For example, let’s randomly sample 10 states in the waffle_divorce data set and build some models.

waffle_divorce <- read_delim(  # read delimited files
    "https://raw.githubusercontent.com/rmcelreath/rethinking/master/data/WaffleDivorce.csv",
    delim = ";"
)
# Rescale Marriage and Divorce by dividing by 10
waffle_divorce$Marriage <- waffle_divorce$Marriage / 10
waffle_divorce$Divorce <- waffle_divorce$Divorce / 10
waffle_divorce$MedianAgeMarriage <- waffle_divorce$MedianAgeMarriage / 10
# Recode `South` to a factor variable
waffle_divorce$South <- factor(waffle_divorce$South,
    levels = c(0, 1),
    labels = c("non-south", "south")
)
set.seed(1547)  # set the seed for reproducibility
# Sample 10 observations
train <- sample.int(nrow(waffle_divorce), 10L)
wd_sub <- waffle_divorce[train, ]
base <- ggplot(aes(x = Marriage, y = Divorce),
               data = wd_sub) +
    geom_point() +
    coord_cartesian(ylim = c(0.6, 1.4)) +
    xlim(range(waffle_divorce$Marriage))
ggplot(waffle_divorce,
       aes(x = Marriage, y = Divorce)) + 
    geom_point(col = "lightblue") +
    geom_point(size = 1.5, data = wd_sub, col = "red") +
    coord_cartesian(ylim = c(0.6, 1.4)) +
    xlim(range(waffle_divorce$Marriage))

When using Marriage to predict Divorce, we can use beyond a linear regression line by using higher-order polynomials. For example, a second-order polynomial represents a quadratic effect (with one turning point); it goes to cubic, quartic, and more. The figure below shows the fit from a linear effect of Marriage, a quadratic effect, and increasingly complex models up to a sixth-degree polynomial. As you can see, as the model gets more complex, the fitted line tries to capture all the 10 points really well, with an increasing \(R^2\). However, the standard error around the fitted line also gets larger and bizarre, meaning more uncertainty in the model parameters.
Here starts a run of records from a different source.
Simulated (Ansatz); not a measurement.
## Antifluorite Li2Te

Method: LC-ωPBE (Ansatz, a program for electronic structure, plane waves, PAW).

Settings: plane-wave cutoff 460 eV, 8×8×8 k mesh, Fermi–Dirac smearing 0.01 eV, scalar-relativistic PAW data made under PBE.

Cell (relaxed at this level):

r2 <- function(object, newresp, newdata) {
    # Function for computing R^2
    ypred <- predict(object, newdata = newdata)
    cor(ypred, newresp)^2
}
rmse <- function(object, newresp, newdata) {
    # Function for RMSE
    ypred <- predict(object, newdata = newdata)
    sqrt(mean((ypred - newresp)^2))
}
# Create six plots through a loop
p_list <- map(1:6, function(i) {
    # Use frequentist analyses for speed
    mod <- lm(Divorce ~ poly(Marriage, degree = i), data = wd_sub)
    base +
        geom_smooth(method = "lm", formula = y ~ poly(x, i), level = .80,
                    fullrange = TRUE) +
        annotate("text", x = 1.7, y = 1.4,
                 label = paste0("italic(R)^2 == ",
                                round(r2(mod, wd_sub$Divorce), 2)),
                 parse = TRUE) +
        annotate("text", x = 1.7, y = 1.2,
                 label = paste0("RMSE == ",
                                round(rmse(mod, wd_sub$Divorce), 2)),
                 parse = TRUE)
})
do.call(grid.arrange, c(p_list, nrow = 2))
Fit of models on the 10 random cases. Top panel: linear, quadratic, and cubic; bottom panel: 4th, 5th, and 6th degree polynomials

Figure 1: Fit of models on the 10 random cases. Top panel: linear, quadratic, and cubic; bottom panel: 4th, 5th, and 6th degree polynomials

Another way to look at model accuracy is the Root Mean Squared Error (RMSE), defined as the square root of the average squared prediction error. RMSE is a measure of prediction error. The smaller the RMSE, the better the prediction is. As you can see in the above figure, more complex models always reduce the RMSE in the data we use to fit the model (also called training data).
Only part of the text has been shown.